A world that I have never really felt a part of is the world of disability. Im not sure if that’s really the right term, but for clarification, im talking about my hands. My alien- like, birth defected shapes attached from my wrist. I was born with three fingers on my left hand, and one on my right, along with several undeveloped fingers. After many surgeries I am left with 5 fingers in total now, one being a toe. I have lived with them for a little over 15 years now, and I am finally reflecting on how different I really am.
As I grew up I was constantly made fun of by my peers, called weird, and strange, and was often pointed at and laughed at. It was a hard thing to deal with as I was trying to learn life lessons and how to make friends. For a while I actually thought that there was something wrong with me because that what I heard from the people I saw the majority of my day. Now that I am older I understand that all kids are like this, afraid of new things and not liking them. Although I forgive the children from my kindergarten, I know that their words have affected me to this day, making me always have a large insecurity.
I feel as though my hands hold me back from my potential, that I could be a totally different person without them, more confident and personable because I would be just like everyone else, I wouldn’t be stared at or judged like I have been my whole life. For all I know I would have lived a different life if I had regular hands. I would have different friends, because I would have been accepted easier, or I may have stayed in Boston because the costly surgeries wouldn’t have happened and my dad wouldn’t have had to get another job. All of that would have shaped me into a different person.

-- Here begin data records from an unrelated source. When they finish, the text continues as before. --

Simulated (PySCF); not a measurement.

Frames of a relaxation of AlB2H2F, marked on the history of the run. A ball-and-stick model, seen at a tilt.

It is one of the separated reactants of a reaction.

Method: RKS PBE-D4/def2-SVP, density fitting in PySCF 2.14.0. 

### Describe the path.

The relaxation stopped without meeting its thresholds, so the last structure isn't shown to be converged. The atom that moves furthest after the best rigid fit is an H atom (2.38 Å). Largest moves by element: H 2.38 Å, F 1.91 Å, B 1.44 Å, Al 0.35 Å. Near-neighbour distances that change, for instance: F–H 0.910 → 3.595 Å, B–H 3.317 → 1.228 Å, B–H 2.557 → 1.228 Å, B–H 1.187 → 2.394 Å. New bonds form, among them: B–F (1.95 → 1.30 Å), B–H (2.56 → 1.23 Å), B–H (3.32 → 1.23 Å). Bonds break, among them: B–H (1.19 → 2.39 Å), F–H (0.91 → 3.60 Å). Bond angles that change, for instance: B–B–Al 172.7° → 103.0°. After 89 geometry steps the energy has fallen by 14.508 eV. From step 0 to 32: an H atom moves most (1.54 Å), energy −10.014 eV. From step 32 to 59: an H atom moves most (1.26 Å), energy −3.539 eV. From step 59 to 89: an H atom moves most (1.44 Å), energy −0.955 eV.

But none of that happened. I am stuck never knowing what would have been, I am forced to live in the present. The world I live in now is a tough one, but I am used to it. At one point I learned that part of my recovery would just be to get used to myself. I had to get comfortable with myself before others can. I understand that people constantly judge me, and that crosses my mind a lot, but I still haven’t fully accepted myself either yet. I feel eyes on me and my hands wherever I go. While im out I feel that I have to be conscious who sees my hands. If I pass kids younger then me or even other teenagers, I usually put my hands into my pockets, or hide them under my sleeves just to avoid awkward glances and whispering voices.
I feel as though I should help others in my situation, because I know exactly what they are feeling. I feel as if I should break through my shy exterior for something good and make this world a little more welcoming.